Government officials and troika envoys appeared close to a deal late on Monday night after seven months of negotiations on the country’s economic reform progress.
Sources told Kathimerini that an agreement was in sight though it remained unclear whether it would be clinched during the night or if the final details would be hammered out in the coming hours or days.
A deal will open the way for Athens to secure further additional rescue loans ahead of the scheduled expiry of some 10 billion euros in bonds in May.
Officials indicated on Monday that progress had been made on some of the points of contention including a series of structural reforms that Greece must enforce to boost competition and on labor issues.
However, troika officials were said to be insisting on layoffs in the private sector despite the government’s readiness to make concessions to demands for the scrapping of automatic pay increases for those on the minimum wage.
The thorny matter of a long-delayed civil service overhaul remained unresolved. Foreign envoys continued to insist on another 2,000 layoffs in the civil service in 2015, according to sources who said that Administrative Reform Minister Kyriakos Mitsotakis rejected the troika’s demand out of hand.

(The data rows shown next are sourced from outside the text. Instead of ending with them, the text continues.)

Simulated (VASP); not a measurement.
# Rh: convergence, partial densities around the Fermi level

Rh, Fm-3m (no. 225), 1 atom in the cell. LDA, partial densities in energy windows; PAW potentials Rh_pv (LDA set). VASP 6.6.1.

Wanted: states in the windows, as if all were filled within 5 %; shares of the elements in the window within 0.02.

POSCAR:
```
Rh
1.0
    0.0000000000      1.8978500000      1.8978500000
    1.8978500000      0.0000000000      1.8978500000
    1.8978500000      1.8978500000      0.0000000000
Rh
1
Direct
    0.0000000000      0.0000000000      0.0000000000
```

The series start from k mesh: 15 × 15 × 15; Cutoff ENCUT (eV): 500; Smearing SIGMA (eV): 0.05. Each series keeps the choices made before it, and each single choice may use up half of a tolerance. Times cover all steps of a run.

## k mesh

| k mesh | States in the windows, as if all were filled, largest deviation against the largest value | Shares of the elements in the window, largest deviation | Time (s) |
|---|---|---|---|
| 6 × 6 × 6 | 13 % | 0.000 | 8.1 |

A key sticking point related to the bulk of a projected primary surplus which the government has pledged to Greeks on low incomes. The government hopes to be able to distribute 500 million euros to low-income pensioners and members of the police and security services. But the troika is said to be pressing for a significant portion of the surplus to go toward growth-oriented measures and toward the state’s huge debts to third parties.
Once a deal is reached, all the agreed-to reforms must be wrapped into legislation and submitted to Parliament. According to sources, the government may submit the multi-bill as one article, rather than several, in a bid to force wavering lawmakers into voting “yes” rather than “no.” “We can’t have a new negotiation in Parliament,” one government source remarked.